# Integrating a vector (Electromagnetism)

1. Jan 7, 2014

### raggle

1. The problem statement, all variables and given/known data

Given $\textbf{E}(z,t) = E_{0}cos(kz+ωt)\textbf{i}$
Find B

2. Relevant equations

∇ x E = -$\frac{\partial\textbf{B}}{\partial t}$

3. The attempt at a solution

Taking the curl of $\textbf{E}$ gives $(0, -ksin(kz+\omega t), 0)$
so
$\frac{\partial\textbf{B}}{\partial t} = (0,ksin(kz+\omega t),0)$

I'm not too confident integrating this, I got
$\textbf{B} = (f(z),-\frac{k}{\omega}cos(kz+\omega t), g(z)) + \textbf{c}$
where c is a constant of integration.

Is this right? The next part of the question asks for the poynting vector and it seems like a lot of work calculating $\textbf{E} \times \textbf{B}$ , would i be allowed to set $f = g = 0$?

2. Jan 7, 2014

### HallsofIvy

Staff Emeritus
Where did you get this "f(z)" and "g(z)"? The "constant" of integration is the vector c you have added.

3. Jan 7, 2014

### raggle

Yeah thats what i'm confused about.
My reasoning is that I have $\frac{\partial \textbf{B}}{\partial t}$ in terms of $\textbf{E}$, and since $\textbf{E}$ is a function of z and t I get the functions of z from partially integrating wrt t.
Should they be 0?

4. Jan 7, 2014

### raggle

Oh wait I think i just got it.
I can put those functions of z into the arbitrary constant vector c can't I?

Thanks!

5. Jan 7, 2014

### vanhees71

From the Faraday Law alone, we can in fact only conclude that
$$\vec{B}(t,\vec{r})=-E_0 \frac{k}{\omega} \cos(\omega t+k z)+\vec{B}_0(\vec{r})$$
where $\vec{B}_0$ is an arbitrary static magnetic field.

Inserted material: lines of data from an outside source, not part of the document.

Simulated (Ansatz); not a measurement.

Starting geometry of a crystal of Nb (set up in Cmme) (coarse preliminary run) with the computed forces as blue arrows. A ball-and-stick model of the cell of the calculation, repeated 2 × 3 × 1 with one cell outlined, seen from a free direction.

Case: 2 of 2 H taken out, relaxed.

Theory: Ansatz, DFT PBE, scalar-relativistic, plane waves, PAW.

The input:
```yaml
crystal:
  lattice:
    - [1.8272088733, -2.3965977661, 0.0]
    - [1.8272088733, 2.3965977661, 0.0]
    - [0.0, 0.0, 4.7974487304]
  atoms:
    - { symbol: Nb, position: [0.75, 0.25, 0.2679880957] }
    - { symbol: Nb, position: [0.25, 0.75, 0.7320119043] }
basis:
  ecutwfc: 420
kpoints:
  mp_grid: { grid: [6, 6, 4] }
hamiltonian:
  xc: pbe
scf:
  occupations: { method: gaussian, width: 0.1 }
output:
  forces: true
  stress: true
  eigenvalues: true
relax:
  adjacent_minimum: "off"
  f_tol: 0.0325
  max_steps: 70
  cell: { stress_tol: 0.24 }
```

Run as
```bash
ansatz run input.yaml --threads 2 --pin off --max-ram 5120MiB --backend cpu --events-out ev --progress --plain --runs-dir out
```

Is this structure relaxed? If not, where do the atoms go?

From Gauss's Law for the magentic field we find
$$\vec{\nabla} \cdot \vec{B}=\vec{\nabla} \cdot \vec{B}_0=0.$$

From the Maxwell-Ampere Law, assuming that there are no currents, we get
$$\partial_t \vec{E}=\vec{\nabla} \times \vec{B} \; \Rightarrow \; \vec{\nabla} \times \vec{B}_0=0.$$
Thus static magnetic field $\vec{B}_0$ is both source and vortex free. Thus if it should vanish at inifinity, it must be 0.

From these additional assumptions we get the usual plane-wave solution.